3 Oct 2012 By Wei Gu

China’s Golden Week has started with two fatal accidents. In Hong Kong, 37 people died when a public ferry crashed into a boat taking revellers to watch a fireworks display. On the mainland, five German doctors were killed in a bus collision near Beijing. Half of China’s 1.4 billion inhabitants are expected to travel during the national holiday. Yet while the country’s new love of tourism is an economic blessing, it creates logistical challenges.

It’s not yet clear what caused the Hong Kong boat crash. However the city, known for its safety and efficient transportation, is struggling to cope with an influx of tourists. Partly because territorial disputes have discouraged Chinese from visiting Japan, Hong Kong authorities expect 20 percent more mainland tourists to visit during the eight-day holiday than a year ago. As many as 7.6 million people – more than Hong Kong’s population – are expected to cross the border during the period.

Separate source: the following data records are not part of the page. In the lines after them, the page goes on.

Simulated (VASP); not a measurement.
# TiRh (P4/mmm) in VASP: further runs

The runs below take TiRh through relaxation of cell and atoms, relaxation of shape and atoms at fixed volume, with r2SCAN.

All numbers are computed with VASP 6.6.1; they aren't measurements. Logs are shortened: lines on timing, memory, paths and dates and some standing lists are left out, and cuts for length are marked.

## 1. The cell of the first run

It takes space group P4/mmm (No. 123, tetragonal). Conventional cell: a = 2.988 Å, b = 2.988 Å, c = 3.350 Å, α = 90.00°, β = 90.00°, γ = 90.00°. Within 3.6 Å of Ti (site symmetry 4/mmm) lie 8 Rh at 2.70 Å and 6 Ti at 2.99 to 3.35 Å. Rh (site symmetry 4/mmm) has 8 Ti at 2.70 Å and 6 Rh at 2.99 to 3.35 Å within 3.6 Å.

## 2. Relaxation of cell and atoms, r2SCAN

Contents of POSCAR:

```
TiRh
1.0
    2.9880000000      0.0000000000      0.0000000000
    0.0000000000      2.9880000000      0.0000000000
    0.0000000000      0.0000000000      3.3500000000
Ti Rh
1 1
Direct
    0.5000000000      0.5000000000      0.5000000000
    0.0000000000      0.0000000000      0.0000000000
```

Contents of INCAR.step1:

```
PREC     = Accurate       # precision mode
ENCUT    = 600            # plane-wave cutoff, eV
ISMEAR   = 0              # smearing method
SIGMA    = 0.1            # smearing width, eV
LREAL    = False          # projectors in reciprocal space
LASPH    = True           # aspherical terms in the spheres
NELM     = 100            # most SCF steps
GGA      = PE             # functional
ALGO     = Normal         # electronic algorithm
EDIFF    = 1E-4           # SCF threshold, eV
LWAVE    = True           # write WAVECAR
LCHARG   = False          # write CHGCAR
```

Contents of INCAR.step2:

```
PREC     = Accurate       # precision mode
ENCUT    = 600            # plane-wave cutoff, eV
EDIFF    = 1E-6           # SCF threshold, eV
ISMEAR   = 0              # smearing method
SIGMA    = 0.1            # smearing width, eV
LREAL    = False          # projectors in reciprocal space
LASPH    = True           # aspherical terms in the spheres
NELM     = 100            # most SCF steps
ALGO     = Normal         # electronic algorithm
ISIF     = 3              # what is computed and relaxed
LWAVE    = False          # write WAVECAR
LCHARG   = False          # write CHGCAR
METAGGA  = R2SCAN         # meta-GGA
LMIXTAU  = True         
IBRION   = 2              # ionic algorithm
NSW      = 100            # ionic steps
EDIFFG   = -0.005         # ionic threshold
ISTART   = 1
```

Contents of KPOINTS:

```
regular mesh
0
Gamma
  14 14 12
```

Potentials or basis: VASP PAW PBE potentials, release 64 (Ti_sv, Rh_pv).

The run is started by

The domestic picture is no better. China’s top travel destinations welcomed 24 percent more tourists than a year earlier on Oct. 1, according to the national travel bureau. While the slowing economy may have dampened demand for luxury goods, Chinese interest in short breaks is still high. The number of visitors to the new Three Gorges dam on National Day was up by 250 percent year-on-year. Almost 36,000 people descended on Xi’an to see the Terracotta warriors on the same day, twice the number in 2011. The mass movement of people contributed to giant traffic jams across the country.

For the rest of the world, China’s latest export –  its people – is only just getting under way. Only 38 million Chinese, or less than 3 percent of the population, currently own a passport, though that number has been rising by 20 percent a year.

Chinese tourism has been a rare bright spot for the global travel industry. The country is now the third-largest spender on international travel, after Germany and the United States, according to the World Tourism Organisation. In 2011, Chinese outbound travel rose 32 percent. As the Chinese start their great march abroad, the rest of the world will see golden opportunities, as well as great gridlocks.